The smoke is starting to clear from the ashes of many private wealth management plans. At Campden's recent Family Investment Workshop in Geneva, Switzerland, family offices said they had lost, on the average, between 17% and 30% of their assets. Some had lost less, others had lost far, far more.

However, what is emerging is a different world of investment and opportunity for family offices and family office owners. In essence, family offices are no longer relying on the traditional financial investment model; instead, they are developing a more strategic and active focus for the future.

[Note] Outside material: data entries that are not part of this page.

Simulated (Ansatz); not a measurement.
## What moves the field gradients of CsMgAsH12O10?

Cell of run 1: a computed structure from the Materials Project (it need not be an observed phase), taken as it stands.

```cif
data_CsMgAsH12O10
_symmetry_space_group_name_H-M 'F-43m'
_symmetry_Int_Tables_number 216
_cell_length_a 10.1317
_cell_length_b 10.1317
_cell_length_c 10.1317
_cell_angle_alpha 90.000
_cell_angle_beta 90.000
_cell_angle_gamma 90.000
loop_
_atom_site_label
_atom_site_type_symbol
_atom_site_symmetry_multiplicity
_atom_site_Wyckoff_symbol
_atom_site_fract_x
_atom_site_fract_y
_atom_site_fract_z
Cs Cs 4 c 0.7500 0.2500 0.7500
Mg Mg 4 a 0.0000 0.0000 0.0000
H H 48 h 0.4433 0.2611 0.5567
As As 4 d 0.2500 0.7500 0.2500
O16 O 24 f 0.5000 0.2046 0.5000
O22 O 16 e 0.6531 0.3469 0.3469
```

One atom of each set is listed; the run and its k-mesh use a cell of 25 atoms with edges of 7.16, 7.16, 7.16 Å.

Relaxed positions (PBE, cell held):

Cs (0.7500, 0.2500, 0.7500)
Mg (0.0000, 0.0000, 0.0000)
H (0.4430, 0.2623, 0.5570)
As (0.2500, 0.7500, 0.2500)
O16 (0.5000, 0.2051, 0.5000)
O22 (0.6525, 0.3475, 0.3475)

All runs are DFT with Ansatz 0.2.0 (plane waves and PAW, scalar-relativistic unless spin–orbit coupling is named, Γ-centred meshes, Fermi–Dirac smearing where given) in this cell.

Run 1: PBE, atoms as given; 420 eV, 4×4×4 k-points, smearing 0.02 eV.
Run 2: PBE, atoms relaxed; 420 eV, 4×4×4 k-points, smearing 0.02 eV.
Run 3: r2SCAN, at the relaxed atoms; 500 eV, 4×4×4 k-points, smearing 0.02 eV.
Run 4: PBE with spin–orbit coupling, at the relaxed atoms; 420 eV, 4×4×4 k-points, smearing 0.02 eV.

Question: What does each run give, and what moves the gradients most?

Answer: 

The strategic management of investments occurs when the owner or their team know the industry and the business underlying the investment, understand the asset that is being acquired, identify and manage the risk that exists and actively participate in the investment process with total open-book transparency. It goes to the very definition and calculation of risk and return. It is important not to confuse these terms with financial and strategic partners in private equity investment, although there are similarities.

Critically, family offices are now finding the expertise they need in the form of other family businesses. What develops is a consortium of family expertise investing in the way families prefer to invest, using their own standards and protecting their own interests as investors. This has significant and far-reaching implications for fund and private wealth managers.

Low returns not always low risk

In the past, the investment process for private wealth was behind closed doors and used a black box approach. The owners took a passive, or detached role in the details of investment, trusting that, for significant fees paid, their professionals in banks, funds or management companies were working for them and looking out for their interests. However, the large private wealth and fund managers forgot rule number one; do not lose the client's money.

They intended to avoid risk by investing in funds, or funds of funds, where informed people would make informed decisions and also follow rule number one. Despite having the best of intentions, it didn't work.

The commonly accepted view of the financial investment model is that safe investments (those without risk) yield low returns. Yet, to the strategic investor, that is a dangerous assumption. Returns of 3% per year may sound low and safe. However, the yield is totally wiped out in the long-term by inflation and black swan events, which happen much more frequently than one cares to admit.

Investing in such opportunities actually loses a significant percentage amount of one's investment over time. For family offices, who think in generations, that is an anathema to their investment strategy. A safe investment in the financial world is inherently unsafe. Put another way, in the recent downturn you may have lost 10 years worth of investing in those "safe" investments.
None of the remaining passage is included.